Providing Temperature Results for Structural and Stress Analyses
C&R Thermal Desktop® allows a thermal engineer and structural engineer to work side by side sharing the same CAD information or design drawings, while both engineers build distinct models that are each honed for their individual needs: even when detailed thermoelastic deformation analysis is needed. In other words, Thermal Desktop's unique model mapping methods means that the thermal model need not be the same as, nor derived from, the structural model.
While Thermal Desktop can directly import all or part of structural FEM models, that step is not necessary to accomplish the accurate export of temperatures and other thermal data back to a structural code for thermal/structural analysis. Pitfalls of competing approaches are avoided, including requirements for "one-to-one" thermal-structural model correspondence and the errors associated with using the structural model to do the mapping.
Thermal Desktop allows an appropriate thermal model to be built using geometric surfaces and solids that are not faceted, and hence do not lose surface area needed for accurate thermal radiation, convection, and contact conductance calculations. It also allows a thermally appropriate mesh that avoids unnecessary details. Thermal Desktop users can create their thermal/fluid models using whatever combinations of finite elements, finite differences, and lumped parameters suit their needs.
When the time comes to produce temperatures for structural analyzers such as NASTRAN or ANSYS, those temperatures are produced at the desired structural element points using the most accurate representation possible: the shape functions and interpolation methods used to produce the temperatures in the first place.

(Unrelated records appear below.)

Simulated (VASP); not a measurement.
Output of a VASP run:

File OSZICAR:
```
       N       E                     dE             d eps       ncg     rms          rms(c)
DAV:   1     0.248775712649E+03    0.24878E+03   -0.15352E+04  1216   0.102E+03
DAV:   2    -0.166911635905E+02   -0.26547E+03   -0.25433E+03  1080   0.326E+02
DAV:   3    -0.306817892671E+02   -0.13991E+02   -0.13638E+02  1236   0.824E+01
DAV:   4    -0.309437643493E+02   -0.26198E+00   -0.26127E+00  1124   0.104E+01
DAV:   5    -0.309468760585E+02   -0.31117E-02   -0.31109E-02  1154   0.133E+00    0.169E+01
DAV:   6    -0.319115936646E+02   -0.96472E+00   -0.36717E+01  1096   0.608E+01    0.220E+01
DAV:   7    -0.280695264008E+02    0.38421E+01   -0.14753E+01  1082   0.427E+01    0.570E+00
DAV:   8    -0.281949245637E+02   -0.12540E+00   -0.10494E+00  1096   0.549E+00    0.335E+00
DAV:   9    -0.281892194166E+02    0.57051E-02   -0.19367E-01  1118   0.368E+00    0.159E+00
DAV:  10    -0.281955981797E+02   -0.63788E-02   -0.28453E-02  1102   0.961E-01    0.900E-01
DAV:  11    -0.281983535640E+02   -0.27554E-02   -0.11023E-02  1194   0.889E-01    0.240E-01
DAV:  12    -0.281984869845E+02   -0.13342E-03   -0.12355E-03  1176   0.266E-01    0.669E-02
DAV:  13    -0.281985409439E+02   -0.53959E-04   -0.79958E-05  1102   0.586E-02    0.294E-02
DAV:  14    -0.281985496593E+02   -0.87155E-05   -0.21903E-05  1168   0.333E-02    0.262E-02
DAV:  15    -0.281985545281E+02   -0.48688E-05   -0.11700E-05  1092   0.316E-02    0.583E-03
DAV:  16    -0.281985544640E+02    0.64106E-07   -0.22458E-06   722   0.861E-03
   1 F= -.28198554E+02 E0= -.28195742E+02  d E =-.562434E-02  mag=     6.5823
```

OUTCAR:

For example, the thermal models at the left were built independently from the corresponding structural models at the right. All models were generated from the same CAD information. The thermal model for the telescope shell uses mostly finite differences, while the thermal model for the mirror support uses mostly finite elements. In both cases, temperatures can be mapped to the independent structural model with a single command.
In fact, using the Dynamic Mode in Thermal Desktop, such mappings can be made "on the fly" as part of the analysis procedure during a transient analysis (e.g., "estimate deflections or thermal stresses every time slice") or as part a parametric sweep ("estimate thermoelastic responses of each design"). This is possible even if the structural model itself changes between each mapping. This "hands off" automated thermal/structural analysis enables design optimization, statistical design, worst case seeking, etc.